Northern governors just raised the political stakes

October 12, 2012
3 mins read

In the lead to the endorsement of President Goodluck Jonathan as the PDP’s candidate for the 2011 election, I wrote a piece for my old Daily Trust column, arguing that by supporting Jonathan, Northern Governors were unwittingly, taking the region to Northern Cameroun.

The chairman of the Northern Governors’ Forum, Aliyu Babangida, replied directly at the PDP rally at Eagle Square that they won’t take the North to Northern Cameroun, but ensure the region’s continued relevance in the scheme of things.

Taking the North to Northern Cameroun was a comparison to the fate of Northern Cameroun, after President Ahmadou Ahidjo was conned out of power by French imperialism, and Paul Biya ascended power. Northern governors have become increasingly unpopular and alienated from the aspirations and hope of their people. The problem was not simply because they supported Jonathan, but largely because they were seen as having failed to use the huge resources accruing to better the conditions of the North.

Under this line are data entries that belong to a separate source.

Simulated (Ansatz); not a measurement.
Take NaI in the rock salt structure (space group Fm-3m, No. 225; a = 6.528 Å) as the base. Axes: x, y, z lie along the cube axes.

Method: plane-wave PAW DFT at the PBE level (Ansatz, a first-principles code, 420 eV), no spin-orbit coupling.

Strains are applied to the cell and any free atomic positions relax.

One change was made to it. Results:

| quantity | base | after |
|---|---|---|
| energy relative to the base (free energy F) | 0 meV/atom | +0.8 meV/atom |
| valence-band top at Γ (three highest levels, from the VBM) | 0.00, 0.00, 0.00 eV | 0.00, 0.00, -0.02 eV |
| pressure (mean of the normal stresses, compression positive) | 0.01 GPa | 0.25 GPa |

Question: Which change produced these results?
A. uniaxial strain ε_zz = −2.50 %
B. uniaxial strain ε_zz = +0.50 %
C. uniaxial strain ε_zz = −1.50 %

It was, therefore, no surprise that they could no longer converge in Kaduna, for their meetings. It became hostile political territory and they found refuge in the Niger State governor’s lodge in the safe remove of Abuja. More than most, Babangida Aliyu realises their alienation from the people and in recent times has championed the need to move closer to the aspirations and feeling of Northerners.

This background is very interesting given the communiqué of their meeting last week. They had met against the background of plans to amend the nation’s constitution. The standout issues were their rejection of state police; call for the retention of the immunity clause; rejection of recognition of the six geo-political zones; a call for the review of the on shore-off shore legislation; an end to a national minimum wage and the plan to set up a committee to study the Petroleum Industry Bill as well as efforts to step up peace building and reconciliation in the North.

It was predictable that the position of the Northern Governors would elicit the normal anger, insults and threats from circles in the South. This is especially related to the onshore-offshore oil revenue; state police and ‘geo-political zones’. They are emotive issues in the South, with oil-bearing states never going to contemplate reduction of inflows of funds. Some groups have even threatened secession in response to the Northern Governors demand for review of the law. The Ghali Na’abah-led House of Representatives was massively bribed by governors from the Niger Delta to pass the law and today, the North feels short-changed! How they hope to achieve reversal, given willingness in the Niger Delta to unleash violence in response, remains to be seen.

Veritable tool of blackmail

It is equally interesting, that ‘geo-political zones’ seem to mean a lot to the political elite, especially in Eastern Nigeria, where it was conceived and imposed on Nigeria, by Dr. Alex Ekwueme. It has become a veritable tool of blackmail in the hands of the Igbo political elite. They deliberately develop amnesia about the origin of the idea. When Ekwueme conceptualised it, he seemed to have forgotten the number of ‘Igbo states’, created out of the old Eastern Region.

They elite then turn around to protest that “South East” is “disadvantaged” in the number of states in the “zone”. Yet, the truth is that states were not created on the basis of Ekwueme’s “geo-political zones.” In fact, apart from the five “Igbo states,” there are four other states in the old Eastern Region.

This is the fact they desperately twist with loads of emotional blackmail! And on the basis of the “zones”, Igbo bourgeois politicians hope to ride to power, in a ‘turn-by-turn’ manner. It was also the basis of the suggestion for a single term of five years.This platform rejects democratic politics and the related consensus building at its heart.

The Northern Governors position might disable this carefully designed Southern political Humpty Dumpty! It is absurd to ask for the abrogation of national minimum wage, when they have refused to reject the huge salaries and emoluments set for them centrally! It is equally a self-serving demand to shield corruption, in my view, to seek retention of the immunity clause. This mixed bag of demands has certainly raised the stakes.

But the central point is for the Northern Governors to abandon their self-serving opportunism, which Babangida Aliyu recognised, to move closer to the aspirations of the North and of Nigeria, for responsible leadership able to reign-in greed and deliver democratic development!